Jan 5

Rev Gav

Is there a time for everything?

In this reflection on bereavement, Rev Gav reflects on what the writer of Ecclesiastes means when writing that there is a time or season for everything.

Ecclesiastes 3:1-4

For everything there is a season,
a time for every activity under heaven.
A time to be born and a time to die.
A time to plant and a time to harvest.
A time to kill and a time to heal.
A time to tear down and a time to build up.

A time to cry and a time to laugh.
A time to grieve and a time to dance.

The writer of Ecclesiastes tells us that there are going to be times in our lives when we experience all these things: birth, death, planting, harvesting, destroying, healing, breaking, building, weeping, laughing, mourning, and dancing. There is a time for everything but, importantly, not necessarily a ‘right’ time for everything. 

I sometimes hear at funerals the phrase, “It was his or her time,” or, “there must be a reason,” as if the person’s death was predetermined and planned by God to be at that exact moment, and this is especially true when the deceased is young or the death was unexpected. I wonder if we do this to protect ourselves and to reassure ourselves that God is in control, however, the truth is that bad things happen to good people at the worst of times. Accidents happen and people get ill for no apparent reason, and, if you will excuse my language, it sucks… big time.

Despite studying theology and philosophy, I do not know why there is so much pain and suffering in the world. I suspect it has a lot to do with free-will and the almost infinite set of possibilities and circumstances that exist. The very possibility for good things, as we perceive them, to happen means there is an inherent possibility for bad things to happen. We live in a world where chaos exists — in our bodies, in our minds, in our relationships, and in the environment, and on days when we reflect on the death of a loved one and the preceding illness, we rightly ask, “Where, then, is God in this?” And the answer is, “Right here with us.”

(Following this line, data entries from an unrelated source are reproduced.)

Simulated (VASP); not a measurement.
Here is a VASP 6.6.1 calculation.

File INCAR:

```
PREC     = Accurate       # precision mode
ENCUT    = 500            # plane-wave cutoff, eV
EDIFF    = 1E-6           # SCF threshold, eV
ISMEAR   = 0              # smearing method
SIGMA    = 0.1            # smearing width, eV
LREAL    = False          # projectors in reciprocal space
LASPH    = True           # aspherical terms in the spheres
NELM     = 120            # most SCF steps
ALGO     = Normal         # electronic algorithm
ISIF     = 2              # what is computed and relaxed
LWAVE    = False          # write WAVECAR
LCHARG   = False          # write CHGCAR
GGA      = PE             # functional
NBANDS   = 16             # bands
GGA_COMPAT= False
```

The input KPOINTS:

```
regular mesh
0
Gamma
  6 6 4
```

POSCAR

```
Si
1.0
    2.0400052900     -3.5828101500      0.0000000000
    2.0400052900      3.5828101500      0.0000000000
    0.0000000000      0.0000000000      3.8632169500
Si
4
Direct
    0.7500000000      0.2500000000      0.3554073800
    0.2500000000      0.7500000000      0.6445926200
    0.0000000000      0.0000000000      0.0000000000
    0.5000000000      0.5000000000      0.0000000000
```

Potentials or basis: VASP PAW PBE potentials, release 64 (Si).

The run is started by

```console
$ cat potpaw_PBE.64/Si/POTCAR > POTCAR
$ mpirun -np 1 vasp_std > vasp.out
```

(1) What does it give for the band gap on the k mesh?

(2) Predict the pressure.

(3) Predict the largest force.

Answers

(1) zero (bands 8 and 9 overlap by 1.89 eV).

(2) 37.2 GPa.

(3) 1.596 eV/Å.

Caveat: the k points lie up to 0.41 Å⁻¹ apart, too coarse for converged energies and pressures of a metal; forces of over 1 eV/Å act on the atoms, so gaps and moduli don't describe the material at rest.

Christians do not believe in a remote, inaccessible God, but a very present and accessible God who stands with us in our suffering, and suffers with us. Some other religions reject the idea of a loving God because a loving God risks that love being rejected and therefore such a God will suffer, and a suffering God cannot be all-powerful, omnipotent, and beyond pain. Not so, Christianity. We believe, know, and trust in a suffering God, a God, who when seeing and experiencing our pain and suffering, hurts alongside us, sometimes carrying us, crying with us, wrapping his arms around us, and comforting us.

Why is the world like this? Why does God choose to allow there to be free-will and a lack of determinism? Why does God allow there to be pain and suffering? Well, as I mentioned, without the possibility there can be no creativity. God is creative and in the process of creating — bringing order out of chaos in the world — and we believe that God has created us in his image, to be co-creators with him and to use our God-given creativity for good in the world.

Why does God choose us to be part of the solution for the world? I think it is something to do with the fact that God loves us. Every act of creativity that we do is bringing order out of chaos, whether creating art or music, listening to a friend, healing a relationship, tending an illness, reducing our dependence on single-use plastics, or finding global solutions to end poverty or hunger. 

Our human creativity knows no bounds, and we are working towards a day when there will be no more hunger or pain or suffering. We are not there yet, but I do know that God is cheering us on, encouraging us, inspiring us, and celebrating with us.

And so we find ourselves here today, weeping and mourning. We have witnessed brokenness, destruction, and yes, death. It is okay to cry. It is okay to be sad when we remember.

And although it may be a time to mourn, my prayer today is that you would know the very real presence of God with you — his comfort, his joy, and his peace, and that you would use your god-given creativity to minister to each other — to hug, smile, encourage, support, and love one another. For it is also okay to give thanks and to celebrate our loved one’s life. It is also okay to laugh and to smile, to embrace, to listen to the Beatles, to sing, to allow poetry to speak to our souls, and to continue to plant, build, harvest, and dance. For there is a time for everything.